I have a testimony!
For over a year, I've noticed a thunking sound in my right hip, but only when I would do Pilates or some other exercise that involved moving my leg back and forth.
Last Saturday, while I was shopping at Walmart, I became aware of a catching, clicking feeling in my hip. It was causing me consistently worse pain, so I went to see my rheumatologist on Wednesday. He said my hip function and rotation seemed fine and it was probably just the joint cartilage starting to wear some. Not the kind of news I wanted to hear.
The pain was constant and nagging, and although not excruciating, my focus was on it. So I am embarrassed to admit that I didn't pray about it. I just accepted it as something I was going to have to deal with. By Friday, it was to the point of clicking if I just shifted my weight from leg to leg while standing.
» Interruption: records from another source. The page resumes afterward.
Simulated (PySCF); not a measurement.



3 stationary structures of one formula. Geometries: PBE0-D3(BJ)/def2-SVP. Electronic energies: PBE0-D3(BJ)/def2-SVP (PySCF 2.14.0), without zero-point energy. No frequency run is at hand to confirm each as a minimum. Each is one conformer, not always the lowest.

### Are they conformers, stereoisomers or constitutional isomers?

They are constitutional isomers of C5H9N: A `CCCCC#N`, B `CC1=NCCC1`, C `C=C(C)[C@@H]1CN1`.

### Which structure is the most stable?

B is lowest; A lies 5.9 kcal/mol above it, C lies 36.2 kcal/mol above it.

Today, a pastor at our church asked to pray for me. I said okay just out of respect for him. So we went to the back of the church (this was before the service got going) and my husband and another woman prayed with me and this pastor. He then asked me to get up and raise my right and left legs alternately, and to thank God for healing me. I started to thank him for praying and to go sit down, but he stopped me and asked how my hip was now.
I took a few steps and turned around and said, "It's not clicking," but clicking came out as a sob because I was truly amazed.
God healed this hip thing, whatever it was.
When I went back to my seat, I felt humbled that God would touch me when I seemingly had no faith in His desire to do so. This scripture kept coming to my mind:
"And He said to them, “Because of the littleness of your faith; for truly I say to you, if you have faith the size of a mustard seed, you will say to this mountain, ‘Move from here to there,’ and it will move; and nothing will be impossible to you," (Matthew 17:20 NASB, emphasis mine).How often have I missed the miraculous because I haven't treated prayer as the powerful tool it is? And I wonder, with the promise in the Bible that we will do greater works than Jesus, what could we accomplish if we truly took God at His word and walked by faith not by sight?